Leaving aside the controversy involving the biggest public health insurance provider and a new round of doctor strikes looming on the horizon, the public health insurance system in the Czech Republic is quite a generous one. But unlike some other EU countries, this generosity does not extend to everyone who lives and pays taxes here. Almost 100 thousand foreigners living in this country have no access to public insurance, and in some cases are denied insurance all together. A number of NGOs have been campaigning to include these people in the public insurance scheme, which would ensure better health standards and more money for the state.
In addition to Czech citizens, EU citizens, and foreigners from outside of the EU with permanent residency in this country have access to public health insurance, which covers a large portion of healthcare expenses. Even those foreigners who do not have permanent residency permits, but are legally employed, automatically contribute to public health insurance. Yet, their families have no access to it. Additionally, self-employed foreigners and their families, foreign students, as well as husbands and wives of Czech citizens, who may spend up to two years on temporary spousal visas, have to rely on private health insurance.
Elena Tulupova, coordinator of the Consortium of Migrant Assisting NGOs in the Czech Republic which is leading the campaign for wider access to public insurance for foreigners, told me about the main problems with this type of insurance.

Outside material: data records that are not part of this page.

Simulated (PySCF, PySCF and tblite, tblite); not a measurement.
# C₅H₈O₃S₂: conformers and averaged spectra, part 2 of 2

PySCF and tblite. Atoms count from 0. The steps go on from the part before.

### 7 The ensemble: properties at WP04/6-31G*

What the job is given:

“Private insurance, first of all, does not have the same extent of coverage as public health insurance. Unfortunately, in practice, our clients are also often faced with situations where they were provided with healthcare, but their insurer refuses to cover it, even though it was in their contract.
“It’s a big problem for children whose parents are from outside of the EU and who were born on the territory of the Czech Republic. In case of problems during the birth or if the child has an illness, private insurers may not even be willing to ensure them. This can result in huge debts and even possible bankruptcy for the family.”
The problem is that private health insurance is not regulated by the same laws as public insurance. Although doctors are required by law to provided treatment to anyone in need, private insurance companies can deny payment on the basis of, for example, pre-existing conditions, even if none were declared during initial screenings. All foreigners residing in the Czech Republic are required by law to have a health insurance plan, but private insurance companies can deny contracts without any particular reason.
Robert Kareš, CEO of the private branch of VZP, the biggest public healthcare insurance company, does not feel that including more foreigners in the public health insurance scheme would help this matter.
“The existing scope of [private] insurance has some limits. Our parent company, the biggest public insurance provider [VZP] made a study according to which if all foreigners were transferred from private health insurance to public health insurance, the negative effect on the state budget would be around 10 billion Czech crowns. So my position is to settle all of those problems, including those concerning newborns with the new bill.”
The bill Mr Kareš is referring to is still in the very early stages of development. And although it may in the end stipulate that private insurance companies will be required by law to insure any foreigner without public insurance, it is not clear if it will pass through Parliament, since efforts to pass similar legislation have failed a number of times in the past. Usually they run up against the economic interests, but Ms Tulupova sees a more veiled reason behind this:
“It has been quite openly said that there is a strong lobby of private insurance companies who are trying to resist this change, because this group of people is very profitable insurance companies.”
In fact, representatives of NGOs and healthcare advocates have carried out their own analyses, showing that state coffers would actually profit from a move to wider access to public health insurance, since more than half of the foreigners living in this country, who would be paying for health insurance, are of productive age and average spending for their healthcare needs is at least 1,000 crowns less per year than for an average Czech in the same age group. And in addition to the business side of it, making sure that children of foreigners get maximum, burden-free healthcare coverage will also help the Czech state adhere to important international agreements such as the Convention on the Rights of the Child.